Thursday, May 20, 2010

Top Ten Server Trends

The tag line for 2010 is definitely “doing more with less.” Research shows that more than 90% of senior business decision makers believe business cycles will continue to be unpredictable in the next few years.

As a result, 80% recognize a need to be far more flexible in their approaches to business and technology, according to a study conducted by HP Research in October last year. This requires IT to build elastic infrastructures that can easily be scaled up or down as business needs change. Other focus areas would also include the need for innovation and additional technology investments.

Manoj Bhoola, HP South Africa’s Country Manager for Enterprise, Servers, Storage and Networking looks at current server trends in the market.

1.     “Urge to Converge” – Convergence of Computing, Networking, and Storage

A converged infrastructure unifies software, servers, storage and networking to improve business, application and infrastructure functions. A converged infrastructure enables simpler management of complex technology environments. Furthermore, organisations are able to use the individual components of their data centres in a synergistic manner, reducing costs and accelerating business growth.

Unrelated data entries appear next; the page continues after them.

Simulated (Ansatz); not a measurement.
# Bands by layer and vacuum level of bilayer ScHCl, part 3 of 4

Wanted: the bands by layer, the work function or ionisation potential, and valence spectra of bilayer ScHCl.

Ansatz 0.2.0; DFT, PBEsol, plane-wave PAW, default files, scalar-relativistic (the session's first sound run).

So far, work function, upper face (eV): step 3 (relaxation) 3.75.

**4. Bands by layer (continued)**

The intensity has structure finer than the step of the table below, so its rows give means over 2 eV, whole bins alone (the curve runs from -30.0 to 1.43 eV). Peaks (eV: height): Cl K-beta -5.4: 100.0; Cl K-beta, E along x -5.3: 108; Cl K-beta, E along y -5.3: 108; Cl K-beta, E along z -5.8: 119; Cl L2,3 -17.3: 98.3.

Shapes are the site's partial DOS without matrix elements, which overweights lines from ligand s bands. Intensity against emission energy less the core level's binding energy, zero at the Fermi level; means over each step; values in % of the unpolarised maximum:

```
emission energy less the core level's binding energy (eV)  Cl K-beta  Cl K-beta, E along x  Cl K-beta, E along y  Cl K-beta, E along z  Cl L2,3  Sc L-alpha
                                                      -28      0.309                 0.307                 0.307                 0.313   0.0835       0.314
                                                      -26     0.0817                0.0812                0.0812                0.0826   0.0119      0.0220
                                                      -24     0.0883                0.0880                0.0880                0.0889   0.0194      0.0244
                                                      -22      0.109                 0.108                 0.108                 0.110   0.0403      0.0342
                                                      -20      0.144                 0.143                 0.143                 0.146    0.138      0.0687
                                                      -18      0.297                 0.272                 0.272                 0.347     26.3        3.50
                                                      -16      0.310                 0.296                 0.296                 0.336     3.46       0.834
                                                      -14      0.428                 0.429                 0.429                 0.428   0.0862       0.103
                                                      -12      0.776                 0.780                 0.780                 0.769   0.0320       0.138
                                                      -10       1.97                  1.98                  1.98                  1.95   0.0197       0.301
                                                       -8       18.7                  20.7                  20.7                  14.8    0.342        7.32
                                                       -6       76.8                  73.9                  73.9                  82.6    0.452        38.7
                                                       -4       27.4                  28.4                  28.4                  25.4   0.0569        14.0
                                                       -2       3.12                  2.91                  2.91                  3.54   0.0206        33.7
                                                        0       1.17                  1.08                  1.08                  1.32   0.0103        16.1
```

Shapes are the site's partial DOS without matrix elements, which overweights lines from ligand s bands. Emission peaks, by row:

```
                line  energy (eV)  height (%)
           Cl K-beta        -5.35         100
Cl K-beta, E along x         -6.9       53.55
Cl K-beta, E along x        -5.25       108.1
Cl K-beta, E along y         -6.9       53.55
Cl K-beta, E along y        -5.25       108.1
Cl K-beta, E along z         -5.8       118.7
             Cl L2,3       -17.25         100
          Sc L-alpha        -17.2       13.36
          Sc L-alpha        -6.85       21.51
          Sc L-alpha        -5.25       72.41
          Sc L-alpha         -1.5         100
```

1.     “Ultimate Virtual” – Virtualisation Beyond the Server to the Infrastructure

Although virtualisation originally gained the most traction with individual servers, we now see virtualisation being applied more broadly so that servers, storage, and networking resources can be pooled and utilised across the data centre. You’ll see companies continue to apply the principles of virtualisation throughout the infrastructure in ways that could only be imagined a few years ago. Client virtualisation will continue to grow as organisations look to meet their employees’ mobility needs and take advantage of declining acquisition costs.

2.     “Scale Up” — Scale-out/Skinless

As organisations in Web 2.0, cloud and high-performance computing (HPC) wrestle with rapidly growing mega data centres hosting thousands of compute nodes, these organisations are looking to leverage technology to maintain a competitive advantage in a crowded marketplace. A “skinless” server design strips out unused features to drive down costs and energy requirements, enabling new business models. 

3.     “Be Cool” – Power and Cooling/On-board Sensors/Power Management

Heat dissipation is a key issue for servers today due to increased server density and workload demands that force IT administrators to make the most of available power. Smart sensors designed into a server can greatly improve their thermal performance while reducing energy loss, thereby lowering power and cooling costs in the data centre. Expect to see an upswing in sensors that automatically control server thermals to optimise power usage and cooling.

4.     “Keep Up with Demands” – Virtual Server-to-network Connections

As companies roll out blade-based virtualisation deployments in order to gain the benefits of agility and reduced costs, many find that they have limited choices for network input/output (I/O). Although virtualisation has led to server and equipment consolidation, the technology has had the opposite effect on networks by actually driving up bandwidth requirements. Expect more companies to adapt interconnect technology designed to simplify the connections of servers to data center networks to maximise the benefits of virtualisation.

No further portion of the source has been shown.